The meaning of Lent. Lent is the 40 day season of preparation between Ash Wednesday and Easter Day. Christians prepare to celebrate the Death and Resurrection of Jesus Christ at Easter through prayer, fasting and almsgiving. During Lent Christians try even harder than usual to live good lives, and overcome the sins that separate us from God.
The colour of Lent is violet (purple), the colour of penitence and mourning. In Lent, we remember that through our baptism we died to sin and were raised to a new life in Christ. This penitential season transports us back to the moment of the fundamental break in our relationship with our Creator and therefore to the possibility of a fundamental healing in that relationship. We prepare for the celebration of Easter, the three sacred days of Good Friday, Holy Saturday, and Easter Day, the days of our Lord’s passion and resurrection.
At St Augustine's, there are a few special activities to help us grow closer to Christ during Lent.
Bible Study- Tuesdays, 7 pm - We learn about, and pray through, the Sunday Gospel readings in Lent.
Eucharistic Adoration (Praying in the presence of Jesus) - Thursdays, 7 - 8 pm
Drop in at any time to spend some time in silent prayer before the Blessed Sacrament.

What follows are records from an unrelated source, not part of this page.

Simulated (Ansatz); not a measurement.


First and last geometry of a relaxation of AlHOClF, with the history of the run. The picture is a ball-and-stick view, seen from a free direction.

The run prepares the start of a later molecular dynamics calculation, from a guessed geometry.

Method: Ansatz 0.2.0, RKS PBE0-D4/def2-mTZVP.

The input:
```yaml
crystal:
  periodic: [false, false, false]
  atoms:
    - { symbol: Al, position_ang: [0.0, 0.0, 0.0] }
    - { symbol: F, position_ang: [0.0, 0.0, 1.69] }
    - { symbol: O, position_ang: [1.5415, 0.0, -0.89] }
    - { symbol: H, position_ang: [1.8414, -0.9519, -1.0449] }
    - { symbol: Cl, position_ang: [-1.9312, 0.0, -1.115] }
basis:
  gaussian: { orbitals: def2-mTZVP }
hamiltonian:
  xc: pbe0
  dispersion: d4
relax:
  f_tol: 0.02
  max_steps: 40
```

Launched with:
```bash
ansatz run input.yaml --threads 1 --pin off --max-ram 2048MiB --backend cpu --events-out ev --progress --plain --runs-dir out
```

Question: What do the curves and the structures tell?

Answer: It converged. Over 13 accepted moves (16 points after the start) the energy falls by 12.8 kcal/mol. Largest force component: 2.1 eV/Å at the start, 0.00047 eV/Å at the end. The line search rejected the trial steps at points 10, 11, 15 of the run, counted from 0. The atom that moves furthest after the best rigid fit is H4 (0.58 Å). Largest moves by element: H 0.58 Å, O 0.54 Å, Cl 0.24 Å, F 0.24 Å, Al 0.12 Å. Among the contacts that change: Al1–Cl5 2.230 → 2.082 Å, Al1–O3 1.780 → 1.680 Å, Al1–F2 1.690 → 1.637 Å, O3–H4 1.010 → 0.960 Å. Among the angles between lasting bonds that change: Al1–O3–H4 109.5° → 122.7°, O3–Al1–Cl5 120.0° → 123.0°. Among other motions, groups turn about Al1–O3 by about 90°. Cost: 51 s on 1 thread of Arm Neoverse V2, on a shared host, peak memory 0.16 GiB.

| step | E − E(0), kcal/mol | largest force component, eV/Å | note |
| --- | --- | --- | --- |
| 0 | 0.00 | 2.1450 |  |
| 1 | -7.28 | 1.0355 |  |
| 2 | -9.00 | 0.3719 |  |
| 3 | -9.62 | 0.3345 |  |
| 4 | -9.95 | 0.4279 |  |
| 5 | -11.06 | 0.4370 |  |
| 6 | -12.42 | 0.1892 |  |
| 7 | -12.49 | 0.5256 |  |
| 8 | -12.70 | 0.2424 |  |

Stations of the Cross - Fridays, 6-6.30 pm
And don't forget - there is Mass each day, as usual (Monday-Friday - 7 pm, on Wednesdays 12 pm)!
THE UNFOLDING MEANING OF OUR LENTEN PREPARATION
On Ash Wednesday, the first day of Lent, we receive a cross marked on the forehead with the ashes. A recommended day for penitential fasting and abstinence from meat (out of the three meals having only one full meal).
On the Second Sunday of Lent the main theme of Gospel is Christ’s hidden glory. The sight of Jesus transfigured is to strengthen us in our Lenten discipline by the anticipated vision of the Son of Man raised from the dead. The three figures, Jesus, Moses, and Elijah, are all models of fasting: Jesus alone in the desert for forty days, Moses alone on Mount Sinai for forty days (Exodus 24:18), Elijah alone encountering God at Mount Horeb after a forty-day journey. Moses and Elijah appear and speak with Jesus of his coming suffering, his ‘exodus’ or ‘passage’. In the Epistle (Phil 3:17-4:1), we eagerly await the coming of our Saviour, who will then give a new form to our body.
On the Third Sunday of Lent, we are invited to abundant life (Isa.55:1-9) while being encouraged and comforted by God’s presence (Psalm 63:1-8). The entry to this abundant life is through repentance which today’s Gospel highlights in the parable of the barren fig tree. Our conversion is nourished by God’s love, who knows that the individual is a frail creature, a small bird caught in a net, helpless upnless God intervenes. (Psalm 24:15-16).
The Fourth Sunday of Lent marks out the middle of the Lenten season. It is also called ‘Laetare Sunday’, from the first word of the Introit ‘Rejoice with Jerusalem and be glad with her’. It is also called Mothering Sunday: ‘the Jerusalem above...is our mother.’ It was customary to visit the cathedral, the mother church of the diocese, the church where one was baptised, and also one’s own mother. Today, catechumens are invited into the embrace of the Mother Church and the house of God. Today we particularly pray for the confirmands of our parish
The old name of the Fifth Sunday of Lent is Passion Sunday, the beginning of a two-week period called Passion Time, which focused on the passion and death of Christ. Today all the statues and crosses are veiled. Entering a veiled church is like entering a house of mourning with the curtains drawn. The liturgy today tells of the Power of the Cross. In these final two weeks of Lent we still turn toward the cross, but the main focus is not to mourn but to ponder more intensely the Paschal mystery, Jesus’ passage through death to life beyond.
Holy Week begins with the Sunday of the Passion, Palm Sunday. This is the central week of the Christian year, the intense and exclusive concentration on the suffering and death of our Lord Jesus Christ. The Holy Week enlarges our understanding of what has changed after the death and resurrection of Christ, what went on then and what continues to go on in the present time. Our procession symbolically represents Jerusalem. We carry crosses made of palm-branches as signs of life, hope, and victory. This procession dramatizes the triumphal entry of Jesus into Jerusalem as the culmination of his ministry. The procession is also an expression of willingness to take up the cross and to follow the Lord of glory along the way of sorrows, through death to the life that lies beyond. God’s might is revealed through Jesus’ humility. The victorious King rides not on a horse, but on a beast of burden, a donkey.